Encoding Techniques (Base64, UTF-8, Hex)

Chapter 17: Encoding Techniques (Base64, UTF-8, Hex)

Introduction

Encoding transforms data from one format to another for transmission, storage, or display. Unlike compression (which reduces size) or encryption (which hides meaning), encoding simply represents data in a different format. This chapter explores Base64, hexadecimal, UTF-8, and other encoding schemes essential for web development, file formats, and data interchange.

Why This Matters

Encoding enables data interchange:

  • Email attachments: Base64 for binary data in MIME
  • URLs: Percent-encoding for special characters
  • Web APIs: JSON with Base64-encoded binary
  • Images in HTML: Data URLs with Base64
  • Text files: UTF-8 for international characters
  • Color codes: Hexadecimal in CSS/HTML
  • Debugging: Hex dumps for binary inspection

How to Study This Chapter

  1. Understand encoding vs encryption - Different purposes
  2. Learn character encoding - ASCII, UTF-8, Unicode
  3. Implement Base64 - Understand bit manipulation
  4. Practice hex conversion - Binary to hex and back
  5. Study URL encoding - Web-safe characters

ASCII and Character Encoding

ASCII (American Standard Code for Information Interchange)
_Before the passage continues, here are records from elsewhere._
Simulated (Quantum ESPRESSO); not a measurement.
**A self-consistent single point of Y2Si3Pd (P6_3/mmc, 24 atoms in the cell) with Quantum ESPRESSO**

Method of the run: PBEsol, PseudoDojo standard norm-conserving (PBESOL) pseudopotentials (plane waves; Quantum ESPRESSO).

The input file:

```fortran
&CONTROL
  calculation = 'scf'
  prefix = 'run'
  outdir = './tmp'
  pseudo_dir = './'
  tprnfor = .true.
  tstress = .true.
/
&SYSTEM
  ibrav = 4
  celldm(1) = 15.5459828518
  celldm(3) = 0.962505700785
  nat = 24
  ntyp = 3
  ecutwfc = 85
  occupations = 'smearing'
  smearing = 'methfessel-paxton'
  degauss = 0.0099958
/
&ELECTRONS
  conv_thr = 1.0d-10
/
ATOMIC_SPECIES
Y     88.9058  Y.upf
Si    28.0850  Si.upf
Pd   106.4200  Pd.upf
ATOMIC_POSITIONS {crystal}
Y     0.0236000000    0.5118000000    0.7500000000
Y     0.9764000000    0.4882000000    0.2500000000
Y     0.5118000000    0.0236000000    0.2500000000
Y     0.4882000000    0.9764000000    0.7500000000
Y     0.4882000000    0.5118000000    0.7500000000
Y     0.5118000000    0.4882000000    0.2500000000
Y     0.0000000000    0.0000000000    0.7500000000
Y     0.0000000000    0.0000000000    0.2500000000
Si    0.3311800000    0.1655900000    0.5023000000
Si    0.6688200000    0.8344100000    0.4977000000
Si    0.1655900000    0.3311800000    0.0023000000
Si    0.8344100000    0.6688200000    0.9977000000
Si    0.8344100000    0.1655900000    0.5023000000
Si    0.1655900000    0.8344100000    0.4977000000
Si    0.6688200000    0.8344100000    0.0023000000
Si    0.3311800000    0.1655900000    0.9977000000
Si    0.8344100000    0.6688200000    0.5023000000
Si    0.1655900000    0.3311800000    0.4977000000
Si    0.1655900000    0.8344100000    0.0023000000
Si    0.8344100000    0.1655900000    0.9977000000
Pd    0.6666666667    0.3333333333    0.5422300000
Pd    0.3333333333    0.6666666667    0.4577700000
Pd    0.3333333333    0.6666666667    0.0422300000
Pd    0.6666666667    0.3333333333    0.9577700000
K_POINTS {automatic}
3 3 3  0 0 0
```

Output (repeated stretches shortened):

ASCII: 7-bit encoding for 128 characters (0-127).

Character ranges:
0-31:   Control characters
32-47:  Space and punctuation
48-57:  Digits '0'-'9'
65-90:  Uppercase 'A'-'Z'
97-122: Lowercase 'a'-'z'

Examples:
'A' = 65 = 0x41 = 01000001
'a' = 97 = 0x61 = 01100001
'0' = 48 = 0x30 = 00110000

C Implementation

#include <stdio.h>

void printAscii(char c) {
    printf("'%c' = %d = 0x%02X = ", c, c, (unsigned char)c);

    // Print binary
    for (int i = 7; i >= 0; i--) {
        printf("%d", (c >> i) & 1);
    }
    printf("\n");
}

int main() {
    printAscii('A');
    printAscii('a');
    printAscii('0');
    printAscii(' ');

    return 0;
}

UTF-8 (Unicode Transformation Format - 8-bit)

UTF-8: Variable-length encoding for Unicode (1-4 bytes per character).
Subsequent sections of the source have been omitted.